Ava Cox, LBJ's Cousin: He would say, "This is Lyndon Johnson, your congressman. How do you think things are running? All right, Ed, what about the crop out there? Do you have a good crop this year?" And he'd come over here and he'd call one's name. "Well, all right, Sid Hyde, how's the cattle business doing today?" "Olin, how's the car business coming on?" Little Olin jumped and looked around. He wasn't expecting that to be called out.

Rep. James Pickle: When he'd land, he'd bank the helicopter over and he'd circle around over the field and throw his Stetson hat out over the crowd. Now, that was dramatic and he had about a four-beaver hat, you know. That was a good one. And when he did it, those of us on the ground who were part of the crew, our job was to go get that hat. We had to reclaim that hat and if we didn't get it, we'd catch "Hail, Columbia" from the boss then.

And he'd say, "Do you know how much that hat cost me? Do you know how much? Have you been in to buy a Stetson hat lately?" We'd say no, of course, we wouldn't 'cause we didn't dare wear a hat like it. He said, "That's coming out of my pocket. You get that hat when we throw it out," and we'd have to go get that hat.

Usually we could get it, but if you got it recovered by a little 10-year-old boy, it was pretty hard to run up and say, "Son, give me that hat," and take it away from him. So it wasn't always pleasant.

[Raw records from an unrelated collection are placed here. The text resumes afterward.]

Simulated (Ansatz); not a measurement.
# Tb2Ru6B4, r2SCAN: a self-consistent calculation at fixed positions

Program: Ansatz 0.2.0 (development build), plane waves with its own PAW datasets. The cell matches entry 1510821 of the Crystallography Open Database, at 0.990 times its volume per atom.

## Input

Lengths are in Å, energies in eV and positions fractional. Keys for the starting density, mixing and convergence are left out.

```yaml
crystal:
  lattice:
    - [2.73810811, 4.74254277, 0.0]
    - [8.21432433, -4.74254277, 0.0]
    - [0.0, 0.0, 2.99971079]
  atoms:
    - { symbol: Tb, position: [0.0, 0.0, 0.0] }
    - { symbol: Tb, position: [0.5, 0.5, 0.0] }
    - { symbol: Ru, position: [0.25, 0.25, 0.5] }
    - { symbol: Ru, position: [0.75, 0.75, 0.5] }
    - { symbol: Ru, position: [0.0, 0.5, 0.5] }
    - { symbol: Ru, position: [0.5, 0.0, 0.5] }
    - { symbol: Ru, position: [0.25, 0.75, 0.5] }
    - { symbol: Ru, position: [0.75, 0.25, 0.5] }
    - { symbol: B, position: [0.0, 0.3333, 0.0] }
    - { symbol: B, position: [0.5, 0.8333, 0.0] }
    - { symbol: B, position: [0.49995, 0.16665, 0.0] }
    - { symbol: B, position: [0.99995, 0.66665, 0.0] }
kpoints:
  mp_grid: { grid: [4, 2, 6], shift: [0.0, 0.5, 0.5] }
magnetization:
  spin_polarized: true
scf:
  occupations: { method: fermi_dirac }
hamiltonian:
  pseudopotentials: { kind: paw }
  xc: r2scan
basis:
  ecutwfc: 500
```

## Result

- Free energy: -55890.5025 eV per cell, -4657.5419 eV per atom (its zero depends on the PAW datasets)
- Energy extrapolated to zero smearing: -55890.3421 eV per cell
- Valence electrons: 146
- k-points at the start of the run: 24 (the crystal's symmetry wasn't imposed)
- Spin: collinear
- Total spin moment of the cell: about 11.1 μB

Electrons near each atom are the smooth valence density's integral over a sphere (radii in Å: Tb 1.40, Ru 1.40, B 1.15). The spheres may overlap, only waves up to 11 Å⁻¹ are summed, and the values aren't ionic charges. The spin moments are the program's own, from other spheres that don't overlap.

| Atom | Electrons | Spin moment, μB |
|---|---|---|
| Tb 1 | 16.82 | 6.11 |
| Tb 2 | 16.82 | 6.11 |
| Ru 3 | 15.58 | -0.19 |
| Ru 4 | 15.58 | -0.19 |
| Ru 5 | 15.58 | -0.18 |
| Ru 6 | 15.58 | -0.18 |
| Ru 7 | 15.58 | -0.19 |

Narrator: Johnson had begun his political life as a Franklin Roosevelt liberal, but in 1948, he ran against the unions, supported big business and spoke out strongly against civil rights. The oil boom had made Texas wealthy and conservative and as Texas changed, so had Lyndon Johnson.

Ronnie Dugger: Well, you had an authentic conservative -- Stevenson -- running against a New Deal liberal -- Johnson -- who has concealed his colors. Lyndon presented himself as more anti-union than Coke Stevenson. Now, what kind of sense does that make to you in terms of who Lyndon really was? None. There's no sense to it except, of course, the absolutely unqualified opportunism of a successful politician of this particular mold. He out-righted the most conservative figure in Texas politics at that time.

Robert Dallek: Some people have tended to idealize Coke Stevenson and see him as a kind of old-fashioned Texas cowboy and man of great integrity. In fact, Coke Stevenson was a terribly reactionary man. First of all, on civil rights, in 1942, a black Texan was lynched in Texarkana and Stevenson gave very little public response against this. And when he was asked privately about it, his comment was -- "You know," he said, "these Negroes sometimes do things which provoke whites to such violence."

And when the 1944 Supreme Court decision was handed down, asserting that blacks had the right to vote in Democratic primaries, Stevenson called it "a threat to our security and safety." He was fiercely anti-civil rights and a racist and a segregationist of the first order.

Narrator: The race was so close there was no way to call it. The lead seesawed back and forth.

John Connally: I said, "I think you're going to win it." He said, "No, I think we've lost it." And I said, "No, it's going to be the reversal of 1941."

Narrator: Three days after the polls closed, the votes were still coming in and Stevenson led by a handful. It looked as if Stevenson would be the new senator from Texas. But Johnson remembered 1941. He was not about to lose again. The election now hinged on the "Duke of Duval County," George Parr, the man who controlled the votes in South Texas.

John Connally: George Parr controlled that county and those people voted the way he wanted them to vote, no question about that, none whatever. Now, the candidates had nothing to do with it.

Lewis Gould: In the nature of things, you don't write down, "Bought these votes yesterday afternoon at 4 o'clock," but obviously, there was some understanding between the Johnson people and the political bosses in South Texas.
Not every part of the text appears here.